CCK threw out the consortium’s bid on grounds that its bid bond, which covered 60 days, did not meet the required threshold of 120. The bidding firms say the CCK did not specify the period that the bond needed to cover.
National Signals Network (NSN) is a consortium made up of the Nation Media Group and Royal Media — the two firms that are Kenya’s biggest broadcasters.
NSN has questioned the validity of Pan African Network Group’s (PANG) bid, pointing to a number of questionable aspects of its participation in the tendering.
The Chinese firm was registered four days to the close of the tendering period and its competitors are questioning how it got the tax compliance certificate that is required as a pre-condition in government tenders.
Kenya’s media fraternity is also apprehensive over the award of the licence to a Chinese firm, a country that has never respected the freedom of expression and which conducts a regular crackdown on the media.
Mr Rege said the fact that only one company had made it to the final stages of the tendering means the process had failed competitiveness test .“If we find out that only one company has been left in the competition, we will not only put the process on hold but we will also have to find out whether or not this company has a 20 per cent Kenyan shareholding as required by law,” he said. 

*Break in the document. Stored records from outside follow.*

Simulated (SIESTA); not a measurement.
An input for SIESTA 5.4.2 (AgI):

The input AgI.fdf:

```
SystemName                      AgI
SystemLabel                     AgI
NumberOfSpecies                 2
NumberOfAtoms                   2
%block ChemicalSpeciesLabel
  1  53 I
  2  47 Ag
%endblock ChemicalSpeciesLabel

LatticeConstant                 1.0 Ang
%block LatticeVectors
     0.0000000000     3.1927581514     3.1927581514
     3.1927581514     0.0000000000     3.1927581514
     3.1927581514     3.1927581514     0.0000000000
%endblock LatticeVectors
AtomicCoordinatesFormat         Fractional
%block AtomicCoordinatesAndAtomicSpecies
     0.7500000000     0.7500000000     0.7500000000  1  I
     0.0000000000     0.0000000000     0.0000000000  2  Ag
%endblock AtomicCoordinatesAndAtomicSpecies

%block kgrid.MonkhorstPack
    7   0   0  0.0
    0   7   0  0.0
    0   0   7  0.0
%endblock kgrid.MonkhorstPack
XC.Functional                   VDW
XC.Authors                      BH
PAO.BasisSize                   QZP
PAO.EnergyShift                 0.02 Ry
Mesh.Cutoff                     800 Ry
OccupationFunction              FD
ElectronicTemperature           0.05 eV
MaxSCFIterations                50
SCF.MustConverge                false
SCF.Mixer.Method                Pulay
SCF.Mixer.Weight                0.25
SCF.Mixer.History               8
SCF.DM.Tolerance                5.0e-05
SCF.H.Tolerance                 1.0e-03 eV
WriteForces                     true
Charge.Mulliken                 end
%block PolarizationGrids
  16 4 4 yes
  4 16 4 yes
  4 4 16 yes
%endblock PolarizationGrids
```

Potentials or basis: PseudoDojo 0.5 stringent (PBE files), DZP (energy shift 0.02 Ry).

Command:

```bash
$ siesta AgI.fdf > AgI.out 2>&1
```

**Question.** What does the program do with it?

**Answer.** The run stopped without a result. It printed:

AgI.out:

Public procurement law requires a tendering process to have at least three bidders to be considered competitive. PANG is owned by two Chinese companies.
Digitisation of the TV broadcast is due in 17 months and is expected to maximise the use of channels by creating more players in the industry.
Mr Linus Gitahi, the Nation Media Group chief executive, has indicated that the consortium will appeal against the decision in court.